When you violate a SHOULD, you need to have a good reason that applies
in a limited subset of cases.

"it benefits me" isn't one of them, otherwise the SHOULD would *always*
apply.

And if the Ack packets are going to arrive at wire-speed anyway (due to
other causes), is there really an advantage to having 32 ack packets
arriving one after the other instead of making it so that the first ack
packet (which arrives at the same time) can ack everything?

If the first ACK confirms everything, you're giving the endpoint a false
sense of how fast the data was received. This is valid only if the
*last* ACK is the only one you retain, but then you'll increase delay.

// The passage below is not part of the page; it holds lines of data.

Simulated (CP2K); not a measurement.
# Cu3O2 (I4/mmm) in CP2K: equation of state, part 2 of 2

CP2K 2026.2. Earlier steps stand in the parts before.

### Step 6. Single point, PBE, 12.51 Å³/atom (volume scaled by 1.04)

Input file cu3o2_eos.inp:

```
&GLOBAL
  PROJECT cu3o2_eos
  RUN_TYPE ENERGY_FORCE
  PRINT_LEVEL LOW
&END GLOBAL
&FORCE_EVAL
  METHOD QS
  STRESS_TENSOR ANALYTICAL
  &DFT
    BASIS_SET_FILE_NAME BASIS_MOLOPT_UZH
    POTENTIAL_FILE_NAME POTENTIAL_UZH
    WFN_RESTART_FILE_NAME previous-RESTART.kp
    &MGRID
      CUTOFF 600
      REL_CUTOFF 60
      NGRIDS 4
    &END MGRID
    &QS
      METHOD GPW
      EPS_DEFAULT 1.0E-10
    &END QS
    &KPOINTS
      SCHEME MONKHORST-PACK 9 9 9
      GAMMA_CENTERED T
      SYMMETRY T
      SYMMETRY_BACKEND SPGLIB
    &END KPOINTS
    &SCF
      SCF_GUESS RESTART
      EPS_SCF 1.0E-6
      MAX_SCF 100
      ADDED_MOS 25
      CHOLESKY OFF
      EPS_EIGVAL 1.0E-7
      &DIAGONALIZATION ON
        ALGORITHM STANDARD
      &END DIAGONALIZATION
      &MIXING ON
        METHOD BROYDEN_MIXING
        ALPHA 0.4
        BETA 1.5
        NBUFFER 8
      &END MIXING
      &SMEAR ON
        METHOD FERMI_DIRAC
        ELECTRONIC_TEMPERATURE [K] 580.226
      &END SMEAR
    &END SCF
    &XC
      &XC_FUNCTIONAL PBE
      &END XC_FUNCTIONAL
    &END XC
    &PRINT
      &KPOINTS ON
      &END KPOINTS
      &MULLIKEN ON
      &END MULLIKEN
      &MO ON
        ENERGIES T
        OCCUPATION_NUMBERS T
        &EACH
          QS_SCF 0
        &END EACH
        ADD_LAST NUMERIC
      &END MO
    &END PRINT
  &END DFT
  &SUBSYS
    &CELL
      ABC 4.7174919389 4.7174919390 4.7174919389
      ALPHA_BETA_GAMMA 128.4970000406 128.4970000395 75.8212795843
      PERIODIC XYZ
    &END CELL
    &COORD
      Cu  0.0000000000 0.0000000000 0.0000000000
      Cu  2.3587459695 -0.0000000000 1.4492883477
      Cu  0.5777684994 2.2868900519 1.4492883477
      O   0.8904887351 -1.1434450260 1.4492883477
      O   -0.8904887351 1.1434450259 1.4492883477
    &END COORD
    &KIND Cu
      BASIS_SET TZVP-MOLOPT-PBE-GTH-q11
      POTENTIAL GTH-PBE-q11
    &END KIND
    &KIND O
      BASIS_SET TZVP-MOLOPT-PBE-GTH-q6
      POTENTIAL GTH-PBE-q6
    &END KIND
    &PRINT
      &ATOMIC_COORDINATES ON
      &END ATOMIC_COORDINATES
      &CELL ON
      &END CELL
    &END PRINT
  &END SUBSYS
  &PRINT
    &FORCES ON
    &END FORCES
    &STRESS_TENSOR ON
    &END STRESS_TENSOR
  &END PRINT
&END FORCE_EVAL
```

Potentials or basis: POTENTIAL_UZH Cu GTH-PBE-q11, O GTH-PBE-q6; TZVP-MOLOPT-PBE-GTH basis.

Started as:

why does it give the server a false sense of how fast the data was
received? the packets don't have timestamps that the server can trust,
they are just packets arriving.

Well, the only reason we can no longer trust them is that an
intermediate device has tampered with them.

no, you could not trust any timestamps in the packets even if nothing changes the packets between endpoints.

See, this is the problem - the DOCSIS modem wants to do what *it* wants,
assuming everyone else plays by the rules, but it doesn't care whether
it violates the assumptions other parties are making.

That's an example of "tragedy of the commons".

And if the server concludes something
different from 32 packets arriving, each acking 2 packet, but all
arriving one after the other at it's wire speed (let's say it's a slow
network, only Gig-E) compared to a single packet arriving that acks 64
packets of data at once, it's doing something very strange and making
assumptions about how the network works that are invalid.

Says who? The RFCs say that this assumption SHOULD be reasonable.

Unless you know that the endpoint supports ABC and pacing, yes, there's
a very distinct advantage to getting 32 ACKs rather than 1. It also
helps with better accuracy on the RTT calculation, which is based on
sampling (and you've killed 97% of the samples).

the 97% of the samples that I've killed would be producing invalid data
for your calculation because they were delayed in returning.

Why do you think that is invalid data? That's an accurate measure of the
return path of the ACK stream.

so how do you sanely conclude anything from 32 ack packets arriving at wire speed back-to-back?

...
And if there is such an advantage, does it outweight the disadvantages
that the extra ack packets cause by causing highly asymmetric links to
be overloaded and drop packets?

Why is it so bad to drop packets?

because forcing packets for other services to be dropped to make room
for acks degrades those other services.

Sure, but remember that we're not here to support the cable company's
business model. They deployed networks that had severely
underprovisioned backchannels so they could use shared channels rather
than routers one step lower in the hierarchy. Now they pull this stunt
so they can fix what's broken with their provisioning model.

The trouble is that it has effects for others in the network, not just
the cable company.

It's not just cable companies. the same sort of thing will happen with half-duplex wifi links where acks will accumulate while data packets are flowing in the other direction.

stop trying to say that this is the fault of one subset of industry and recognize that there are lots of legitimate reasons for this.

Highly asymmetric links are not just 'cable companies underprovisioning their networks'. DSL lines are highly asymmetric due to the difference in the cost of the transmitters on each end of the link. As are Satellite IP systems, etc.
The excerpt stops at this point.